Mr Conway announced this week that he will stand down as an MP at the coming General Election, after David Cameron withdrew the Conservative whip following a scathing Commons committee report on his employment of Freddie.
He now faces a possible second inquiry into the job he gave his elder son, while Scotland Yard are considering a demand for a police probe to examine allegations of fraud.
In his first interview since the report from the Commons Standards and Privileges Committee, Mr Conway told the Mail on Sunday: "I am not a crook... I still believe I have done nothing wrong."
Monday's report said there was no record of Freddie, a full-time student at Newcastle University, performing any work in return for the £40,000 he received over three years and said he was "all but invisible" at Westminster.
The arrangement was "at the least an improper use of parliamentary allowances" and "at worst, a serious diversion of public funds", said the report.
But Mr Conway insisted that both Freddie and Henry - who he employed earlier - did the work for which they were paid.
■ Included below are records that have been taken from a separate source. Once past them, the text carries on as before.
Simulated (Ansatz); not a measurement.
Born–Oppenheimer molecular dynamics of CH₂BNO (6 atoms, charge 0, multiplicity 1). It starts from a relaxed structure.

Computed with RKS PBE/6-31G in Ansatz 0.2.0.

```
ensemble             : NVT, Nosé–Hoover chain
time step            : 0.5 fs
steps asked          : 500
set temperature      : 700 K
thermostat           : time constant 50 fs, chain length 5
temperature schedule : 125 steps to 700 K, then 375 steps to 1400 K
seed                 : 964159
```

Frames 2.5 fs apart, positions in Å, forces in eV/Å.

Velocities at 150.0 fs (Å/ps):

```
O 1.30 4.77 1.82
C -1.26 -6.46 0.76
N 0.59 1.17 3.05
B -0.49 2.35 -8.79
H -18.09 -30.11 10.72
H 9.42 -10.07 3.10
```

Freddie, 22, would regularly make the three-hour journey back from Newcastle to go through his father's post and emails at home in London, as well as working for him during the long university holidays, he said.
"A lot of students do part-time work. He was working for his father rather than working in McDonald's," Mr Conway told the Mail on Sunday. "He used to come home frequently. He would go up and down like a fiddler's elbow while he was away. There are MPs who commute greater distances than that on a weekly basis and some are three times Freddie's age. I don't think it was unusual."